November 2004 
Volume 03, Issue 7 
Focus on Finance

A transforming experience

Finance seeks to achieve common processes, systems


For most folks, balancing their checkbook every couple months is relatively simple. But imagine how tricky it would be if you were trying to reconcile more than a dozen general ledgers comprising thousands of different accounts with data input from hundreds of distinct information systems that use different charge lines and cost-accounting methods.

5 main areas of financial commonality

The Finance organization of Boeing aims to achieve commonality in five main areas over the next few years. Those areas are

• A single, common chart of accounts that accommodates the requirements of World Headquarters and the business units with definitions utilized by the general ledger, consolidation and financial planning systems.

• A common general ledger system using a single configuration of PeopleSoft software. It's envisioned that automated processes will feed all business unit systems into the general ledger (accounting) system with little or no data translation.
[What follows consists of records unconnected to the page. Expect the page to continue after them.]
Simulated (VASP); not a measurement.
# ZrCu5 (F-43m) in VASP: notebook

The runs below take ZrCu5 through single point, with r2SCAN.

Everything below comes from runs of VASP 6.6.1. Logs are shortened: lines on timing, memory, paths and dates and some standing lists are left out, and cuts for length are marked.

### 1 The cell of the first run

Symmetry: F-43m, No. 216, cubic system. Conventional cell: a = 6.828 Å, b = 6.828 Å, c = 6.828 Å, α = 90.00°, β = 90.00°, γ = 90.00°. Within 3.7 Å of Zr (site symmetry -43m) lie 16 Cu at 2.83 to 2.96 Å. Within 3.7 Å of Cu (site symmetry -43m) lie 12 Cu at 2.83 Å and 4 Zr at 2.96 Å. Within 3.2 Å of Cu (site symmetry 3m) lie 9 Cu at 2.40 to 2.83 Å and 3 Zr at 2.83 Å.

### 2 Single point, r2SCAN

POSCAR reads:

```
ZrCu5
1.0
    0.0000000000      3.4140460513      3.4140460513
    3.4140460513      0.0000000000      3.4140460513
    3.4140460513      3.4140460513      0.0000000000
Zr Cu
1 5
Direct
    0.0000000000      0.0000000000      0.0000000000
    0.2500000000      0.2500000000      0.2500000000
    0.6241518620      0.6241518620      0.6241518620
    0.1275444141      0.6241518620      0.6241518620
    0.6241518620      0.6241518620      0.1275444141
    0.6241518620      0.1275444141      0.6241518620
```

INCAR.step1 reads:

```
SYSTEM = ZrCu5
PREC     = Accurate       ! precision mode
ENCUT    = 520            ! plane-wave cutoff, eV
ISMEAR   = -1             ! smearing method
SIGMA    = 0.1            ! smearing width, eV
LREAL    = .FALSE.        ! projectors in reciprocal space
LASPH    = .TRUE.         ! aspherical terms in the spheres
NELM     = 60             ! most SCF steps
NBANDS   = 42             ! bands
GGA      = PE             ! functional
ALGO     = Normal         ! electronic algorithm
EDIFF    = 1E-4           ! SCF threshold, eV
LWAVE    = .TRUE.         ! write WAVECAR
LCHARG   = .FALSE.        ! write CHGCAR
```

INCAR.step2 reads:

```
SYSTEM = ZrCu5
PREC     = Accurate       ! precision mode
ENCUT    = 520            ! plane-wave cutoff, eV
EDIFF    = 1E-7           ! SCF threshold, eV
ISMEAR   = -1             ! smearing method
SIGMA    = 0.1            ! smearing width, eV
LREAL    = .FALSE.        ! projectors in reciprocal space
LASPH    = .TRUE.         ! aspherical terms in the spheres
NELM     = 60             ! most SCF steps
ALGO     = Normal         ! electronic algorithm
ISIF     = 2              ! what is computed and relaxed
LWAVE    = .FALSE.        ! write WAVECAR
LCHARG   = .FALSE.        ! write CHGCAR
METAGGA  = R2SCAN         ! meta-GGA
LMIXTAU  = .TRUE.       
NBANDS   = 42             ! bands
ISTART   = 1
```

• A common charge-line data structure across the enterprise, supported by common business processes for charge-line generation, validation and application.

• A common consolidation process using a single computing system configuration. The process and system will support multiple levels of consolidation, real-time processing and state-of-the-art consolidation processes for intercompany and foreign exchange.

• A common financial planning process and system that is integrated with the enterprise consolidation system and the general ledger (accounting) system.

That's the challenge Boeing faces each quarter in consolidating the enterprisewide financial results, such as those announced Oct. 27. For Boeing, "closing the books" means rounding up figures from many different finance systems and applications, only 10 percent of which are common across the company. That lack of interoperability adds expense, delays closing and hampers real-time business decisions.

Earlier this year, Chief Financial Officer James Bell tasked his 8,700-person team with migrating to common Finance processes and systems wherever possible. Finance Transformation, as it's called, is a companywide drive to establish a common financial process and systems environment that reduces variation among Boeing business units and maximizes shared computing applications. The initiative aims to effectively collapse hundreds of disparate applications into a streamlined and interoperable architecture that speaks with a single voice and provides financial data faster, better and cheaper than today.

Finance's emphasis on commonality reflects market trends at Boeing business units. Integrated Defense Systems is helping its military customers' transformation for next-generation warfare by making the most of information technology and a common, open architecture to support precision and better, faster decision-making. Commercial Airplanes is helping its airline customers meet their need for greater efficiency, cost-savings and interoperability.

Spearheading the initiative is Rich Smoski, vice president for Finance Transformation. He oversaw similar integration efforts in Boeing's People organization. There he led implementation of a single, integrated payroll and human resources system that replaced 47 previous systems.

"The Finance Transformation vision is to achieve common execution of critical finance activities across Boeing and have processes and systems capable of supporting them more quickly, efficiently and cost-effectively than we do today," Smoski said.

Clearly, some Finance systems are unique because of differing business and customer requirements, (e.g. commercial vs. government). But by making common those that aren't, Smoski said, Finance can provide better and more timely data, facilitate more informed business decisions and improve company competitiveness. This also will allow Finance employees to spend less time mechanically entering data and more time performing value-added analysis.

The move to common Finance systems also is driven by business and regulatory imperatives. The current lack of operability delays closing, requires rework and manual data entry, and limits Finance staff mobility among Boeing's business units. It's also a big part of why it costs nearly 3 percent of the company's annual revenues, or $1.5 billion, to perform Finance at Boeing.

For the past four months, Smoski's team has reviewed Finance processes and systems, and created implementation plans to achieve commonality in five main areas over the next few years (see box above).

The first item to be tackled—a single, common chart of accounts—will be implemented by the end of the first quarter 2005, said Ken Fuegmann, director of Finance Transformation. Defining the common charge-line is expected to take the first half of next year, and it will be implemented in parallel with the common accounting system beginning in 2006. The common consolidation system should also be in place by 2006. And a common financial planning system will be partially implemented by the end of that year.

Additional integration may be added later. Some 50 to 75 percent of Finance systems could become common by 2008, but that decision will be driven by what's best for the enterprise, Fuegmann said.

While final budget and resource needs are still being hammered out, a ballpark cost estimate for Finance Transformation is $750 million over four years, Smoski said.

The return on this investment will be reduced Finance costs over the long term. That, and an uncommonly better way of doing Finance at Boeing.